Motherboards with the Z77 chipset and PCIe 3.0 coupled with Ivy Bridge will be the ones to get if you still haven't gotten SB and are waiting for IB FINALLY we'll be able to get true tri-CF/SLI in a motherboard under $200. While two of the slots would be running at 4x, remember that they support PCIe 3.0 and it's therefore the equivalent of PCIe 2.0 x8. And since the 28nm GPUs from NVIDIA and AMD will support it, we'll get a true solution at last. Since the chipset will also support USB 3.0, vendors can combine both the chipset and add a Marvell or ASMedia controller so we can have 6 to 10 USB 3.0 through I/O ports and headers. Yay!
 
A nice gaming platform for sure, but a feature set not much different than the current sandy 6-series. Many 6 series boards have pcie3.0 support, usb 3.0, etc. Not to mention current, and probably next gen, graphics cards don't even saturate pcie 2.0 bandwidth.
 
[citation][nom]ojas[/nom]So this means pcie 3.0, usb 3.0, IGP with dx11, similar naming scheme, lower tdp...if they manage to deliver decent entry level gpu performance while delivering on their promised performance increase over sandy bridge, intel have a huge win lined up for them.i hope amd gets its act together soon enough...[/citation]

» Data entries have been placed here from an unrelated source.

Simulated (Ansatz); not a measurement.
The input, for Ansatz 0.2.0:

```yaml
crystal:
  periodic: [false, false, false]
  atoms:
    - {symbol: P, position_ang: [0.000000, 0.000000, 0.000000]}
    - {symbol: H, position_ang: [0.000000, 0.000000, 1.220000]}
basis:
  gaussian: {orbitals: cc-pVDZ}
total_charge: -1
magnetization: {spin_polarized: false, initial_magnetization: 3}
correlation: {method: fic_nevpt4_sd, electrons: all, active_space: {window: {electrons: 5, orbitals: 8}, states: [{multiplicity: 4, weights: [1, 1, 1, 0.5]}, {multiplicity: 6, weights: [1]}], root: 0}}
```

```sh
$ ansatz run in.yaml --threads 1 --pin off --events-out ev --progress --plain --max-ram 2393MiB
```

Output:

For most users. Unfortunately, most people buying desktops and even laptops today are gaming users who need a little more 'oomph' than any Intel GPU would bring to the table.
 
I'm not planning to build another system "this soon"...
But this are still good news.

:)

Not to mention that an article on Tom's with no mention of certain "fruit" is refreshing.
 


Probably true even with the IB top-end GPU which Intel says will be some 60% faster than the one in Sandy Bridge, although S/A has an articlen mentioning 2X performance. It should be comparable to LLano's.
 
Looks nice but I already have a motherboard that does PCI 3.0, i7 2600, OCZ SSD and it runs buttery smooth no matter what I throw at it. At this point in the game everything else is just overkill unless you use CAD or do video editing.
 
for the love of god toms will you make it so if you post a damn picture when you click, it will actually link to a MUCH larger image, not one thats like 50% bigger?
 
[citation][nom]geekapproved[/nom]X79 is like X58, but won't be around as long. Anyone who buys it will be disappointed just like X58 users were when something faster for 1/2 the price comes out 2 months later. Trust me. Wait for IB.[/citation]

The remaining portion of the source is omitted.